Parallelization
By default, each function step is executed only after the previous one is fully completed. If any amount of steps should be executed in parallel, the following steps detailed below must be met:
In the protocol
__init__
definition add the following instruction:
def __init__(self, **args):
super().__init__(**args)
# ...
self.stepsExecutionMode = STEPS_PARALLEL
# ...
This attribute will make all the steps functions run at the same time by default now, and it will be necessary to define the dependencies between them to only parallelize the functions that can be parallelized.
In the protocol
_defineParams
method add the parallelization section defining the number of threads to use.
def _defineParams(self, form):
# Subsitute N for the number of threads you want
# your protocol's form to use by default.
# It has to be an integer greater than 0.
form.addParallelSection(threads=N)
# ...
In the protocol’s
_insertAllSteps
function, the steps to be executed by the protocol need to be inserted with their dependencies. An example is provided below:
def _insertAllSteps(self):
"""
In this function the steps that are going to be executed should
be defined. Two of the most used functions are: _insertFunctionStep or _insertRunJobStep
"""
# Defining list of function ids to be waited for by the createOutputStep function
deps = []
for element in myList:
# Calling processConversion in parallel with each input data
deps.append(self._insertFunctionStep(self.processStep, element, prerequisites=[]))
# Insert output generation step
self._insertFunctionStep(self.createOutputStep, prerequisites=deps)
def processStep(self, element):
# Do something with that element
def createOutputStep(self):
# Generate ouputs
In this example, we have two functions:
processStep
createOutputStep
processStep
is a function that has to be executed once for each element in the list, and, in this case, it is going to happen in parallel.
Calling function _insertFunctionStep
, returns an id given by Scipion to the function being inserted. Also, when calling that function, a param named prerequisites
has to be supplied. This param must be a list containing all the ids corresponding to functions that need to be executed before the function being inserted can start. If that function has no dependencies, the list needs to be empty, but it still needs to be supplied, or else some errors will occur (this will get fixed soon, but, in the mean time, keep in mind that at least an empty list has to be passed).

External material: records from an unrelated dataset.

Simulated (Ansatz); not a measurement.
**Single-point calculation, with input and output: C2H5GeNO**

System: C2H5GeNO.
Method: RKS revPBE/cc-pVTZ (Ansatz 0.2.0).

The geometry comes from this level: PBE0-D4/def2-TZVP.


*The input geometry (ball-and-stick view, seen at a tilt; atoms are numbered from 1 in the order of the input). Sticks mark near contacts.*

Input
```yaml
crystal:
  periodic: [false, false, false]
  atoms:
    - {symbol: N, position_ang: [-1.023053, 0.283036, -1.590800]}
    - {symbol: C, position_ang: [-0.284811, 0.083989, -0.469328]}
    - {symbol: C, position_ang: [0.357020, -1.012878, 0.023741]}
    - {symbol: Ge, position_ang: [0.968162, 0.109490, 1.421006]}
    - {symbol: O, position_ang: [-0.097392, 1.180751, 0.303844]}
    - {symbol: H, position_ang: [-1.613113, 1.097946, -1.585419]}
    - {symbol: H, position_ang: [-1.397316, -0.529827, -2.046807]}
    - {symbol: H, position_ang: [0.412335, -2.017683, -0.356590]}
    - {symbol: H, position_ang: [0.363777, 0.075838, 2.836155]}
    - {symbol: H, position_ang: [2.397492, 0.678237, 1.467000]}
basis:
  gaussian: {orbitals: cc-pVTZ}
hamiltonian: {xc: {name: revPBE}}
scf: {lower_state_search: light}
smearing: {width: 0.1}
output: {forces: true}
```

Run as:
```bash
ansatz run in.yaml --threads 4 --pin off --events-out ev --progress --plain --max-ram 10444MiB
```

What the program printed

Going back to the example above, processStep
has no dependencies, so the prerequisites
param has an empty list for each of them. Additionally, this function takes one positional param (element
), so that param needs to be passed before the keyword argument prerequisites
.
Every function id being generated by the insertion of each instance of processStep
has to be stored in a list, in this case deps
. This list will be the param prerequisites
of function createOutputStep
. Which means that createOutputStep
will only start once every instance of processStep
has finished. If an empty list was passed instead of those function ids, createOutputStep
will start at the same time than the rest of functions, resulting in errors if it needs some data produced by other ones.
Note: Every step function needs to be inserted within _insertAllSteps
. That is, because, the protocol’s GUI while running, shows a progress status in the format of StepsCompleted/TotalSteps, and TotalSteps only take account the steps introduced within the _insertAllSteps
function. If there is any call to _insertFunctionStep
from another function, even it that function is being called inside _insertAllSteps
, the protocol GUI will end up with more completed steps than total steps (i.e. 100/80). This does not break protocol’s results at all, but it is not ideal for a user to look at either.